Those who crossdress on a part-time basis (as opposed to those who do so as an outlet for an actual feminine gender identity) pretty much always, I think, begin with the assumption that”she”is a role they put on and take off at will. The assumed struggle is to be convincingly female while she is in evidence given the life-long acculturation to the male role in society.
The flip side of that assumption being that their ability to be fully male when “in drab” is not in any danger of erosion. Whether the subject is his interests, his voice, his mannerisms, or whatever – 100% maleness (at least to the extent such traits were ever present) continue unabated. Perhaps the more committed dresser is willing to make certain aesthetic compromises, such as shaving some areas of the body, or getting a regular manicure, or wearing the hair a bit longer than they otherwise would have – but I don’t think that’s true of the majority.
But I have to ask – have you noted some bleed over from “her” into your male lifestyle? Maybe you are more obsessed with facial skin care than you used to be? Maybe you are more likely to enjoy a “chick flick”? Maybe you find the locker room joviality that reduces all women to sex objects to be either tiresome, or intriguing in ways you’d not have considered before? Maybe you’ve developed a much stronger sense of urgency about housecleaning or cooking (I know, gender stereotype alert, but lets be honest – it’s impossible to separate gender stereotypes from crossdressing).

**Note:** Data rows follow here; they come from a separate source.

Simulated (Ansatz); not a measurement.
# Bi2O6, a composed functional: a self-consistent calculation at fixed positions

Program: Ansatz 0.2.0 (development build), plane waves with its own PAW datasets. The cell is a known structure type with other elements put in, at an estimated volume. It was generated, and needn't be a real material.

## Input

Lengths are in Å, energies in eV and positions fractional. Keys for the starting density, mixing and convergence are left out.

Maybe it’s subtle mannerisms you’ve trained yourself to do in your feminine role and you catch yourself doing when in guy mode. Say the way you cross your legs or how much hip you put into your walk. The list of possibilities are long. Which in turn provokes consideration of whether you think your unaware friends have ever “read” some of your actions, comments, or attitudes in guy mode as feminine. And how did that make you feel if it has happened? To what extent are you passionate about keeping the aspects of your life separate, as opposed to being flattered that “she” got noticed, however unintentionally? I imagine for some it would be warm fuzzies, for others sheer panic.